When I first started writing about credit unions, lo' these many years ago, there were a number of things that shocked me, not the least of which was a fire-and-brimstonesque speech by then NCUA Chairman Norman D'Amours about the evils of competition (sometimes called "coopetition") among credit unions.
Another big shocker: credit union CEOs not only took my calls but sometimes even answered their own phones. Having come from reporting on investor-owned utilities and the deregulation of the electric power industry, and mainstream press before that, I was far more used to people running the other way when I tried to talk with them and getting stonewalled by PR flaks.
But perhaps the biggest surprise of them all was that once I got these CEOs on the phone, not only would they tell me all about some strategic plan they were implementing — they'd even offer to send me copies of their data.
I remember thinking, "why on earth would they do that?" But now, of course, I know. They do that because this isn't merely an industry, it's a cooperative movement. Which takes us back to that fire-and-brimstonesque speech by D'Amours.

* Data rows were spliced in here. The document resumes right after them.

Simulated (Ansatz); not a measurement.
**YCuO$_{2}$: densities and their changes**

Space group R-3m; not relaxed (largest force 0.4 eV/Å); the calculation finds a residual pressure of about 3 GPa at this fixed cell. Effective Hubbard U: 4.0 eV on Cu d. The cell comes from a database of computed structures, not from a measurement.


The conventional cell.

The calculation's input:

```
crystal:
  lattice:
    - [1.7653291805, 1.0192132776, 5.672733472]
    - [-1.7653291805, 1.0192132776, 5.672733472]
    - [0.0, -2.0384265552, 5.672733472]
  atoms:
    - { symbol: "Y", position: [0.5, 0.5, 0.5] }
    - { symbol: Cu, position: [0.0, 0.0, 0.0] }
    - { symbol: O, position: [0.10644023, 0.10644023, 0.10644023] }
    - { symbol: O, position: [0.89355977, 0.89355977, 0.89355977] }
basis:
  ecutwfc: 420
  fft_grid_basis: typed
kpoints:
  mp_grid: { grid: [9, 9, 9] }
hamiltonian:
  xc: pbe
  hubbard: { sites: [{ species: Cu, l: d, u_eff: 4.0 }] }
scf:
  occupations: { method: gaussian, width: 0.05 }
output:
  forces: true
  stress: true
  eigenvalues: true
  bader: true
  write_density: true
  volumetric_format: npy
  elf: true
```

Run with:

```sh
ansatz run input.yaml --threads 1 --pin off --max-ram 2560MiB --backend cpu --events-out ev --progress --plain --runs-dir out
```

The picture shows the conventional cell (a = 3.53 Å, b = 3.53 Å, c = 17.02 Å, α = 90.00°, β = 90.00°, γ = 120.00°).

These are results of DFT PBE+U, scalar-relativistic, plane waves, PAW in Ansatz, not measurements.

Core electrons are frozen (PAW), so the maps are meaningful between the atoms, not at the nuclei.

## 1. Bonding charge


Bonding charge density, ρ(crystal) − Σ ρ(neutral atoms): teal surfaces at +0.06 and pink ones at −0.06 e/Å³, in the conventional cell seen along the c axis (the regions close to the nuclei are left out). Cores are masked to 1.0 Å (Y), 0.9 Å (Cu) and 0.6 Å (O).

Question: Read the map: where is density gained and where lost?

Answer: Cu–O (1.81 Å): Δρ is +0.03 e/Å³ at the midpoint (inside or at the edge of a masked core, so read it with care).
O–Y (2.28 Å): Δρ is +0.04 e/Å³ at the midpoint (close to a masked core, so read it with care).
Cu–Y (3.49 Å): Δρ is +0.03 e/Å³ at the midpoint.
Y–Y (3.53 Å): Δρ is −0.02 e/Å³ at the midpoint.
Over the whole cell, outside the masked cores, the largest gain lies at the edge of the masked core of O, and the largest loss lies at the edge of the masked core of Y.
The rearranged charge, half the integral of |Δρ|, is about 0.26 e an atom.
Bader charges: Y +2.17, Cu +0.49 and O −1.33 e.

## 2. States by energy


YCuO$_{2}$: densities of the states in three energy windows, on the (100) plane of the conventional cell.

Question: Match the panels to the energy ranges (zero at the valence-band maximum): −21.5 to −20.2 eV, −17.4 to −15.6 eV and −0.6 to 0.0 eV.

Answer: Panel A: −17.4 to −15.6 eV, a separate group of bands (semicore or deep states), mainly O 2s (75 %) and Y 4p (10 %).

He was preaching the evils of allowing more and more overlapping fields of membership, saying that the advent of such competition would leach the cooperative spirit right out of the movement. And I'm not going to tell you that this hasn't happened at all — over the years, I have found pockets of particularly competitive credit unions that don't want to share their secrets of success because they happen to be in an area rife with institutions with significant FOM overlap — but it hasn't happened on the wide scale that D'Amours foretold.
And a perfect example of that is CU Journal's Best Practices Awards, aimed not only at recognizing innovative approaches being implemented at credit unions across the country, but also at providing the "lessons learned" so that other CUs can adapt these award-winning initiatives themselves.
This week we finish up our Best Practices Awards with a cornucopia of great ideas that CUs were only too happy to share with others, including:
- How United FCU contracted with a concierge service to help take care of employees' personal business so they could stay focused on credit union business
- Why Vital CU committed to changing its corporate culture. Hint: resulting 25% loan growth after previously having negative loan growth
- How Logix CU automated 70% of its data processing, allowing it to do more with less
- How Mission City FCU made a mission out of turning the aftermath of the Great Recession into an even greater opportunity resulting in a booming loan portfolio
- Why Cabrillo CU turned to e-signatures not only to decrease the cost of shuffling paper but also to ensure employees can spend more time serving members
- How Mountain America CU solved its connectivity issues in-house, delighting its members along the way
- What drove a 34% increase in online banking usage and caused Fingerlakes FCU's mobile growth to skyrocket by more than 128%
- Why Securityplus FCU didn't just rebrand, it redefined what living up to that brand means for employees when they're serving members
- How Missouri CU Association used intelligence gathered through polling to develop a more effective awareness campaign
- How a core conversion at Northwest FCU led to a discovery that allowed the CU to increase usage of online mortgages by 50%
- And in a perfect example of the cooperative spirit, Gold Coast CU and PBC CU are sharing award for sharing a mortgage loan officer, despite being in almost direct competition with one another
These days, I'm no longer surprised when credit unions are perfectly happy to share the secrets of their success with other credit unions. What's more shocking to me is when credit unions don't take advantage of it when they do.